Last Dream - PC Review

Every RPG fan has that one special experience that brings them into the genre. So when my brother told me that he played what seemed to be a hardcore Final Fantasy I, not only did I raise my eyebrows, but I said sounds like fun and I set out to attempt it. Last Dream is the story of a man who gets separated from his children while on a beach, and he winds up in this mystical realm where he sets out to figure out what happened and if he can make it back.

Using the RPG Maker system today carries a lot more weight than it did compared to just a few years ago. The stigma that exists from building a game using an engine of this type is slowly starting to fade with the Indie style games becoming more and more popular and modifications becoming more and more impressive. Games such as this one from White Giant, as well titles of Aldorlea and Rose Portal Games, are really good examples of this. Last Dream uses a heavily modified RPG Maker system and introduces several elements that change up the gameplay making this much more than just an old school styled RPG.

Last Dream plays like a classic old-school RPG where players wander towns, dungeons, and the overworld battling monsters and gaining experience to level themselves up as the story unfolds. Now where would the real fun been if that was all that was offered since it’s all be done before? Everyone loves a good story but sometimes a game needs more than that to keep a players attention until the end and vice versa.
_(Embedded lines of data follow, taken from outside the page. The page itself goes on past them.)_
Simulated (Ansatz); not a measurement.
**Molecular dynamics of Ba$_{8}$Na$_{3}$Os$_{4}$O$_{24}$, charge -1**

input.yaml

The first game changer is that certain classes can bring different exploration elements to the game. The Engineers class may obtain skills to make tunnels allowing faster movement from one location to the next much easier whether it’s inside of a dungeon or out in the field. Rangers can tame a specific animal (that is not a chocobo) to ride across the plains without the heavy threat of encounters. Thieves may loot without raising the chance of being found out by the town guard and being thrown into jail. There are a total of eight classes that can change how your experience plays inside dungeons and outside in the fields. The above three are just some examples, but there are also several mage and fighter styled classes for combat.

On top of different classes to choose, there are also multiple options that can be selected. Seemingly more common since the release of Square Enix’s Bravely Default, settings such as the difficulty, encounter rate, and where a player may save can all be changed at any time to suit a player’s preference or party status. Do you want to save anywhere? Only at save points? Or anywhere as long as it’s not inside of a dungeon? Last Dream can be modified to suit each individuals RPG needs with the various options.

Last Dream generally relies on the random encounter system for combat until hunting quests are discovered. Hunting quests can be taken after entering the appropriate guild. Only one of these may be accepted at a time and these battles are something else entirely. It’s these battles that will test the might of your party and wiping out is entirely possible. The general location of where these powerful foes is normally given at the start of the quest and these marks can be found roaming the overworld map as a wandering sprite. Little details like this really help to make Last Dream more intriguing. The combat windows themselves feel like a blend of the two classic formulas with the party sprites on the right and the enemies on the left as well as the party sprites on the bottom section of the screen with the command actions and status effects.

Battle Commands are mostly consist of general Attack, Magic, and Item selections. Where there is a slight difference to this formula is that Macros are not only a selection, but may be set up inside of the menu screens for a variety of different actions. Undefined actions will default to the attack command, but this gets very useful when you want everyone else to attack and the thief to steal.

The last of the game changers is the unique take on leveling up the party’s skills and abilities. Each level grants points to earn skills from a list and points to boost each character’s stat points. Skills require more effort to unlock as they start off with an expensive cost, but not only do they have level requirements attached, they also require possessing the prior skills in the list to be obtained. The stat points are more plentiful, but the cost per stat point differ upon the characters class. The class specific abilities cost much less to obtain while the inverse is also true. This being said, sometimes it’s worth it to spend the extra points into Hit Points. Both of these not only help make progression easier, but make taking on hunting quests a little more manageable.

Last Dream is an interesting blend of an old school RPG with new elements that can change how the experience comes across. It is worth trying out all the different classes to see what kind of choices for exploration are open as well as what suits your needs the best for combat. The versatility for Last Dream was a joy to play and it makes me excited not only for it’s current in development expansion, but also it’s sequel.